Tech Giants Propose “Critical” Piracy Shield Regulation Amendments

Tech and communications group CCIA has listed dozens of recommendations in its response to a public consultation on regulatory amendments concerning the Piracy Shield IPTV blocking system.
Highlighting what it describes as several critical issues, CCIA hopes that telecoms regulator AGCOM will consider its proposals in light of “significant risks” to the principles of freedom of enterprise and expression.

From: TF, for the latest news on copyright battles, piracy and more.

pshield-fix1-sMore than a year after its official debut in February 2024, Italy’s controversial Piracy Shield blocking system is yet to deliver on the key predictions justifying its launch.

Claims of piracy’s total elimination quickly evaporated, taking predictions of major economic benefits down with them. The pirate sites causing the issues are now rarely mentioned by the authorities. Instead, telecoms regulator AGCOM and major football rightsholders have sought to toughen up legislation, and through a current public consultation, amend copyright protection regulations.

Public Consultation

Proposals for new technical and operational changes were reported last month. Hampered by the veil of secrecy surrounding Piracy Shield and its operations, input from the public has little chance of being taken seriously. Fortunately, the most important issues won’t go unaddressed.

A submission dated April 3 by the Computer & Communications Industry Association (CCIA) is notable for the members it represents; global tech giants such as Amazon, Apple, Cloudflare, Google, and Meta, among others.

“Like many other operators in the digital sector – whether based in Italy, in other EU Member States, or outside of Europe, – we have been expressing serious concerns about Italy’s Piracy Shield, which AGCOM has chosen as a tool for issuing orders to block internet sites (i.e. within the very short time frame of 30 minutes),” CCIA’s submission reads.

“These requests are made by rightsholders without due process or possibility for recourse. Hence, we believe that the Piracy Shield poses significant risks to the principles of freedom of enterprise expression, as established by European and Italian law.”

Piracy Shield Risk Factors

The basic factors said to contribute to these risks are well known. The Piracy Shield system was developed by a company affiliated with football league Serie A, one of the few companies currently allowed to use it. The technical features of Piracy Shield have never been made public and participation in the technical committee was by invite only and few operators from the digital sector were invited.

Subsequent operational errors, including overblocking affecting Cloudflare and Google Drive, also feature in the submission, but the specifics can be found in the regulatory amendments proposed by CCIA.
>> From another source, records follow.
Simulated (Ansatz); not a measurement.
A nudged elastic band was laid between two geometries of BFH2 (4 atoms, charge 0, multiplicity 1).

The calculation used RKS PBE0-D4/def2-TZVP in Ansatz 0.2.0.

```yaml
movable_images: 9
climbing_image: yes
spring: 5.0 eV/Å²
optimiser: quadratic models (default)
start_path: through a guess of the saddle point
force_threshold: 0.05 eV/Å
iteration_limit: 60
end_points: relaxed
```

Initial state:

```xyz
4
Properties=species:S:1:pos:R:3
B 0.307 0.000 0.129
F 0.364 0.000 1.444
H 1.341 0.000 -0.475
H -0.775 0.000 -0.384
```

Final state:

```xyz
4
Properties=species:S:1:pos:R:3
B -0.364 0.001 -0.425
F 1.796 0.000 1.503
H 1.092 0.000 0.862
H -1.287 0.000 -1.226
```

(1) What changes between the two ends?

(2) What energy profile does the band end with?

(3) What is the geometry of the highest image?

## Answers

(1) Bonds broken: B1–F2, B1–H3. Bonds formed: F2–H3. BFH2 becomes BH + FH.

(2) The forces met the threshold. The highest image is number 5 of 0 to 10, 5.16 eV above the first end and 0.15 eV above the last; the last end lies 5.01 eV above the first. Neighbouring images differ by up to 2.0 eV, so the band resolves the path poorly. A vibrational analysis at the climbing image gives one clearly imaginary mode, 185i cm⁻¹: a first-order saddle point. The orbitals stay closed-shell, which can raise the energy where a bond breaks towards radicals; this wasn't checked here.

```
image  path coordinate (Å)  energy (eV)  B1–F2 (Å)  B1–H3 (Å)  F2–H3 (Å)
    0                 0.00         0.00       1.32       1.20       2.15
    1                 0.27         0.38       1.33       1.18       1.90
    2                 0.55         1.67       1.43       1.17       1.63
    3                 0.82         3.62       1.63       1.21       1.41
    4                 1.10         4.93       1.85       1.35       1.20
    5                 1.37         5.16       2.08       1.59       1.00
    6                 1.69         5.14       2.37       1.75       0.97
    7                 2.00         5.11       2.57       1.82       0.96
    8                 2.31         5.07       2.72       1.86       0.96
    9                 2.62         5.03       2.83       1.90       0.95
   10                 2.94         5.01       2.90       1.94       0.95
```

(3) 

(Note: Machine translations may lack nuance, original documents included below for reference)

Proposed Changes to Regulations

According to CCIA, Article 8, paragraph 3 of AGCOM’s draft, awards AGCOM the power to issue orders to remove content from servers hosted outside Italy (in other EU Member States), based on a reference to provisions in the Digital Services Act (DSA).

While the provision to which AGCOM refers is unknown, establishing the scope of AGCOM’s jurisdiction is important. To that end, CCIA calls on AGCOM to identify the provision “that you believe to establish this extra-territorial power.”

On the same theme, CCIA takes issue with paragraph 4 directly after.

ccia-1

The issue here begins with the assertion that AGCOM should be awarded powers to issue orders to remove content from servers hosted outside Italy. AGCOM currently has the authority to compel Italian ISPs to block access to servers, usually foreign, to prevent those servers being accessed by users in Italy.

Given the similar end result, CCIA notes that when it was previously envisaged that AGCOM should be awarded local blocking power, that was promoted “precisely with specific reference to the hypothesis of servers located beyond national borders, as a substitute for the direct order of removal.”

References to the Digital Services Act

That AGCOM intends to make use of provisions available under the EU’s Digital Services Act (DSA) is a complication, especially when the provisions aren’t made clear, as the ‘extra-territorial’ example above shows.

Further DSA-related issues quickly raise their heads too, specifically concerning Article 9, Orders to act against illegal content. The relevant sections below from the DSA (EU law) and AGCOM’s reference to that law, are followed by a comment from CCIA.

ccia-resp-art9

A second translation of CCIA’s comment (in yellow) reads as follows: “Provision should be made for compliance with the formal requirements for authority orders in Article 9 of the Digital Services Regulation, referred to in this same rule as the source of the information obligation.”

This statement may serve as a reminder that removal orders issued under Article 9 of the DSA impose a reporting obligation on intermediary recipients. However, for an order to be considered valid under Article 9, the issuer must ensure that takedown orders contain the following at minimum:

(i) the legal basis for the order under EU/national law (ii) a statement explaining why the information is illegal, (iii) information to identify the issuing authority, (iv) clear information enabling the intermediary to identify and locate the illegal content, (v) information about redress mechanisms available, (vi) details of the authority to receive information about the effect given to the orders.

Major Concerns Over Draft Regulations in Article 10

The real dispute takes place around Article 10, Precautionary proceedings for violations relating to audiovisual content broadcast. To appreciate the gulf between AGCOM’s stance and that of CCIA’s members, the first page of proposals tackle several fundamental issues that AGCOM has thus far refused to discuss.

Basics include the requirement that when AGCOM issues a blocking order, a timeframe of 30 mins to implement it safely isn’t realistic. Five days, on the other hand, is too short for those wrongfully blocked to file an appeal. Calls for improved transparency have also fallen on deaf ears, but the full list goes on…..and on.

A gulf of disagreementagcom-ccia-1

CCIA concludes its submission with a request for a dedicated hearing but before that, the tech industry group urges AGCOM to reconsider its approach.

“We take the opportunity to encourage AGCOM to reconsider its blocking approach and instead focus its efforts on targeting the actual hosts and distributors of pirated content and on protecting content at the source,” CCIA’s submission adds.

“Network-level blocking does not remove content from the internet, can easily be circumvented and is ultimately ineffective in combating piracy, reducing infringing content, or deterring sophisticated piracy tactics.”

CCIA’s summary is available here (pdf), the full set of proposals here (docx, Italian)

From: TF, for the latest news on copyright battles, piracy and more.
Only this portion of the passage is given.